Vices
I think I spelled that right. Vices. Those little addictions we have that help us cope with our stressful lives. I thought of this because it is about the 1 year anniversary of the day I quit smoking. I forgot the exact date, but I remember is it was towards the middle of January 2005. I suppose I should be happy, but it's a small victory. I had one of my worst cravings just this past weekend. Goddamn tobacco companies!!! That's a might powerful addiction. It's like being a recovery alcoholic or someone who was addicted to an illegal street drug. I will always struggle with this. I have overcome the physical, chemical dependency, but it's the behavior that stays with me. It became so much a part of my identity that I had to relearn how to act. That is why they tell teenagers not to start. Don't ever start, EVER! I wish I could go back in time to the first 4 or 5 times I tried cigarettes (it took a few tries before it stuck) and slap the hell out of myself a few hundred times. 15 year old idiot. My father had been a smoke for years, and quit when I was about 10 years. He quit because everytime he would I light one I would complain and cry and basically ruin any chance of him actually enjoying the cigarette. Ironic, I know.
I know there are some people who are able to smoke socially, or only a few times a week. But for the majority of smokers I know, it's a daily habit. An expensive, unhealthy, stinky addiction. For me, I did most of my smoking in the car or in the evenings to wind down after work. I was at about a pack a day. Crazy.

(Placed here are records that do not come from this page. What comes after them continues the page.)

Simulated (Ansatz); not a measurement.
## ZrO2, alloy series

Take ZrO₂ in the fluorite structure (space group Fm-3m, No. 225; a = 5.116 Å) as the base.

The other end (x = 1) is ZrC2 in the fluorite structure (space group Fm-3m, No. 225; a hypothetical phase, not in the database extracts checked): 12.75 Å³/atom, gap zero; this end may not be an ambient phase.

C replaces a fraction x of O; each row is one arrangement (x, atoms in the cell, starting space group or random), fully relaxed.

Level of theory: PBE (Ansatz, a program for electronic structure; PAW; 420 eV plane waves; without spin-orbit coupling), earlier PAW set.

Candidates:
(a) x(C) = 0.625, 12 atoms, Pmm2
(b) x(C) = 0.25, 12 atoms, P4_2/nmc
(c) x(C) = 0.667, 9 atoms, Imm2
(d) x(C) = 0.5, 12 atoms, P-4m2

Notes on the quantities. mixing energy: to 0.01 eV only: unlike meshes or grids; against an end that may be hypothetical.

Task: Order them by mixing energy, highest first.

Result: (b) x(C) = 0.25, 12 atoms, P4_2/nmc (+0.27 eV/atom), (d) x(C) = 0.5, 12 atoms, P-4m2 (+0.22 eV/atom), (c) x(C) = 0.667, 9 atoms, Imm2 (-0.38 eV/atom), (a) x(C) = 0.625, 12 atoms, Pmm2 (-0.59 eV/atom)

After a 4 year self imposed prohibition I recently decided to let myself start drinking a little alcohol, only to find that I have pretty much lost a taste for it. I went for my standard Heinekin, but it tasted nasty. I had to sip it slow and try to convince myself that I was enjoying it. I had a few glasses of wine and champagne during the holidays, but it didn't feel right. I have virtually no tolerance anymore and I don't like getting drunk, so I didn't drink more that half a glass. The truth is, I prefer a lemon flavored Lipton Iced Tea to a beer any day. Hm.
I had a point when I first started this post but it escapes me now.... Oh yeah. I want a cigarette. Damn it.
That is all.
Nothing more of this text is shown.